Exhibit 10.4
AUDACY ACQUISITION EQUITY COMPENSATION PLAN
As Amended and Restated
1. Purpose of Plan. This Audacy Acquisition Equity Compensation Plan (the “Plan”) was assumed by Audacy Inc., a Pennsylvania corporation (the “Company”) in connection with the merger of QL Gaming Group, LLC (formerly RotoQL, Inc.) and a merger subsidiary of the Company. The Plan is designed to offer employees, directors, Consultants (as hereinafter defined) and Non-Employee Directors (as hereinafter defined) of the Company and its Affiliates (as hereinafter defined) as may be selected in the sole discretion of the Committee (or, in the absence of the Committee, the Board) a greater stake and closer identity with the Company and its Affiliates through Awards (each, as hereinafter defined). The Plan is intended to advance the best interests of the Company by providing those persons who have a substantial responsibility for the management and growth of the Company and its Affiliates with additional incentives by allowing them to acquire an ownership interest in the Company and thereby encouraging such persons to continue to remain employed by, or in the service of, and increase the value of, the Company or its Affiliates. The availability and offering of the Awards under the Plan also increases the Company’s ability to attract and retain individuals of exceptional managerial talent upon whom, in large measure, the sustained progress, growth and profitability of the Company and its Affiliates depends.
2. Definitions. Certain terms used in the Plan have the meanings set forth below:
“Affiliate” means any “parent” or “majority-owned subsidiary” of the Company, as such terms are defined in Rule 405 of the Securities Act. The Committee shall have the authority to determine the time or times at which “parent” or “majority-owned subsidiary” status is determined within the foregoing definition.

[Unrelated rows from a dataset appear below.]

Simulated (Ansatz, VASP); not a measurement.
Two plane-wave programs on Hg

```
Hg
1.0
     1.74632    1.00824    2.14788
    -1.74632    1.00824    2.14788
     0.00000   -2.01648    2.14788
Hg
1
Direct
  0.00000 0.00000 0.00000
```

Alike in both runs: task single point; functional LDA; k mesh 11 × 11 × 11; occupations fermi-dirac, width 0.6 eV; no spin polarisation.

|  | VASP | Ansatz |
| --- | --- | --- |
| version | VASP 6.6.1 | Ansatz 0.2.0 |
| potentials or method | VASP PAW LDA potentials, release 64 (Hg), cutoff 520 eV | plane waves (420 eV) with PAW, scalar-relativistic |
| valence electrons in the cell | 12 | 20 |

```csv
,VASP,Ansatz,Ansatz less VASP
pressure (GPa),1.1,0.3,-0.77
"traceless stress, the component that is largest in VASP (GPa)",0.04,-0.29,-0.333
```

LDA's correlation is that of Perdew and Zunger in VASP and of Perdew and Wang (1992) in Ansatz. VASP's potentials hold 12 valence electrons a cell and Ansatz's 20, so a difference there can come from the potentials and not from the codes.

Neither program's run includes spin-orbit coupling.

“Award” means a grant or sale, as applicable, of an Incentive Stock Option, a Non- Qualified Option, SAR, Restricted Stock or shares of Common Stock to a Participant under the terms of this Plan. Each such Award shall be made pursuant to the terms of an award agreement (the “Award Agreement”) between the Company and the Participant which will specify the terms of such Award, including, without limitation, the vesting requirements, if any, applicable to such Award.
“Board” means the Company’s board of directors.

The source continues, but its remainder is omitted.